Furthermore, we used 10-fold cross-validation and R-squared (

R^{2}

) as validation methods, and metrics of the evaluation function to evaluate the candidate feature subsets. However, we did not set any stopping criterion; as a result, the best feature subset with the best cross-validation score could be selected. After the best feature subsets were chosen through SFS and SBS, the two feature subsets were evaluated on the independent test set [28], and the best one was selected as the final feature subset.

Moreover, we used recursive feature elimination with cross-validation (RFECV) to implement feature selection for RF instead of using SFS and SBS, as the combination of sequential feature selection and RF could increase the computational complexity and cost. RFECV trains the model on the initial set of features and computes the importance of each feature. Then, it finds the feature with the smallest ranking criterion and eliminates it from the feature set so as to create a new feature subset [30]. After creating a new feature subset, RFECV will use cross-validation to evaluate the model which is trained on the new feature subset. If cross-validation shows that the performance of the model improves after eliminating the feature with the smallest ranking criterion, RFECV will continue to the next loop. This procedure is repeated until cross-validation shows that the performance of the model becomes worse after eliminating the feature with smallest ranking criterion [21]. Furthermore, the measure of ranking criterion we used was the impurity importance based on the mean decrease in impurity which was computed on the RF model [31,32], and we used 10-fold cross-validation and

R^{2}

as a validation method and metric for RFECV. However, we did not set any stopping criterion; as a result, the best feature subset with the best cross-validation score could be selected.

Finally, we mainly used the default values of the learning parameters in the scikit-learn package while implementing feature selection. However, random_state parameters of the DecisionTreeRegressor and RandomForestRegressor were set to popular integer 42 in order to produce the same results across different calls [31], and the max_features parameters of the RandomForestRegressor were set to the square root of the number of features according to the typical value of that hyperparameter [26].

2.3. Regression Models

This study was concentrated on the regression task; therefore, we employed three basic and classic ML algorithms for regression to build predictive models and examine whether those basic and popular ML algorithms are good enough to address our prediction task.

2.3.1. K-Nearest Neighbor

The KNN algorithm is used for memory-based and instance-based learning; therefore, there is no model needing to be fitted [33]. To begin with, we need to choose the distance metric in order to measure all distances between the test sample and the training samples in the feature space. The common distance metric measures are the Euclidean distance and Manhattan distance, and they are defined as [34]:

Euclidean distance = \sqrt{{(x - p)}^{2}}

(2)

Manhattan distance = |x - p|

(3)

where

x

is a training sample and

p

is the test sample [34].

Next, we needed to select the value of k to find the k closest training samples (neighbors) that were closest in distance to the test sample; then, we could compute the predicted value for regression by returning the average value of the k neighbors [35]. However, the predicted value mentioned above does not take into account the distance weighting; as a result, the k neighbors have equal influence. On the other hand, we could choose distance weighting, allowing the neighbor which is closer to have more importance or influence [34]. In a word, the KNN algorithm can achieve good results in practice, and it is very simple [33].

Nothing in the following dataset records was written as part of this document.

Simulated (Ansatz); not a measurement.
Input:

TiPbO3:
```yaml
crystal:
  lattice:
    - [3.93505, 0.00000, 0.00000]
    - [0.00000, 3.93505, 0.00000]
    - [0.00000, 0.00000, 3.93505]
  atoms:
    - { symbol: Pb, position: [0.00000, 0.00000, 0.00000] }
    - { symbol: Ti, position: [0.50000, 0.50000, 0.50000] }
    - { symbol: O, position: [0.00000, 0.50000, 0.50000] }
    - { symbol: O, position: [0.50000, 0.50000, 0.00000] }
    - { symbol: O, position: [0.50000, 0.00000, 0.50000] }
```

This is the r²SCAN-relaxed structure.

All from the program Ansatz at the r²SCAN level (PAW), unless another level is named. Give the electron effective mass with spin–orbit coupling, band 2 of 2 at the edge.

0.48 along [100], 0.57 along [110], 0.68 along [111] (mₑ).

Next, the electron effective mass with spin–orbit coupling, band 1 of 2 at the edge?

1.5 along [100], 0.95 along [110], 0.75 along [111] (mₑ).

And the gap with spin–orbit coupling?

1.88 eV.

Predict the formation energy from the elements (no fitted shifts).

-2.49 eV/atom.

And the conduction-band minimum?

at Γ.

2.3.2. Classification and Regression Trees

CART is a tree-based algorithm, and it can be used for both classification and regression [36]. In other words, CARTs contain classification trees and regression trees [35]. However, we only focused on regression trees because this study aimed to predict continuous values.

To begin with, a CART is typically constrained to construct binary trees in the consideration of computational cost [35]. Specifically, CARTs will grow by means of binary recursive partitioning, i.e., the parent node will always be split into two child nodes, and then each child node will become a parent node and will be split into two child nodes. This process will continue until the node is a terminal node [37].

Moreover, CARTs will search all possible features and all possible values (split-point) to find the best split which can achieve the maximum homogeneity of the two child nodes. In other words, choosing the best split is equivalent to the maximization of the change in impurity function, which is defined as [38]:

∆ i (t) = i (t_{p}) - P_{l} i (t_{l}) - P_{r} i (t_{r}) \underset{x_{j} \leq x_{j}^{R}, j = 1, \dots, M}{\arg \max} [i (t_{p}) - P_{l} i (t_{l}) - P_{r} i (t_{r})]

(4)

where

∆ i (t)

is the maximization of the change in impurity function,

i ()

is the impurity function,

t_{p}

,

t_{l}

, and

t_{r}

are the parent node, left node, and right node, respectively,

P_{l}

and

P_{r}

are probabilities of the left node and right node,

x_{j}

is feature

j

,

x_{j}^{R}

is the best split value of feature

j

, and

M

is the number of features [38]. After the best split is chosen, the samples whose value are greater than the split-point will be assigned to the right node, whereas the rest will be assigned to the left node [26].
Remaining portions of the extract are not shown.